// maths › Angles

Angles & angle types

Classify any angle as acute, right, obtuse, straight, or reflex, and find its complement and supplement, with a live protractor dial that sweeps to the angle you enter and names its type instantly.

acute < 90° · right = 90° · obtuse 90–180° · straight = 180° · reflex 180–360°

Frequently asked questions

What are the main types of angle?

An acute angle is less than 90°, a right angle is exactly 90°, an obtuse angle is between 90° and 180°, a straight angle is exactly 180°, and a reflex angle is more than 180° but less than 360°.

What is the difference between complementary and supplementary angles?

Complementary angles add up to 90°, while supplementary angles add up to 180°. For example, 30° and 60° are complementary, and 110° and 70° are supplementary.

Can you give a worked example?

Take 135°. It is larger than 90° but smaller than 180°, so it is obtuse. It has no complement (only angles under 90° do), but its supplement is 180° − 135° = 45°.
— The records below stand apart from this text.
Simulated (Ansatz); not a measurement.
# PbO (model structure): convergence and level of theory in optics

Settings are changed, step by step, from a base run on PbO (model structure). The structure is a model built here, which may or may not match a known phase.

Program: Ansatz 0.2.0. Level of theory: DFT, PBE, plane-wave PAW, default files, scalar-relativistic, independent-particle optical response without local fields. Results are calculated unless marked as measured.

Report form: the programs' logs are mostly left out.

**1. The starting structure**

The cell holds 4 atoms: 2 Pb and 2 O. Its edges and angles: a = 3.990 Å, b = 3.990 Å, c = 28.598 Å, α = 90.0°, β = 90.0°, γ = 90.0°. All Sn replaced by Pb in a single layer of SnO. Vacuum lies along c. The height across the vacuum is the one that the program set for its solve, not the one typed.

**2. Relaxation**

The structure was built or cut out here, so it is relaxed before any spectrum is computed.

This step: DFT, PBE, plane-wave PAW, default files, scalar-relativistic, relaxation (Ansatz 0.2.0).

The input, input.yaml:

Why does a reflex angle go beyond 180°?

A reflex angle measures the larger opening between two rays — the way round that is more than a straight line. Every angle below 180° has a reflex partner that completes the full 360° turn.

Where is this used in real life?

Carpenters and builders check right angles for square corners, navigators and pilots work with reflex and acute bearings, surveyors measure angles of slopes, and graphic designers and animators rotate objects by precise angles.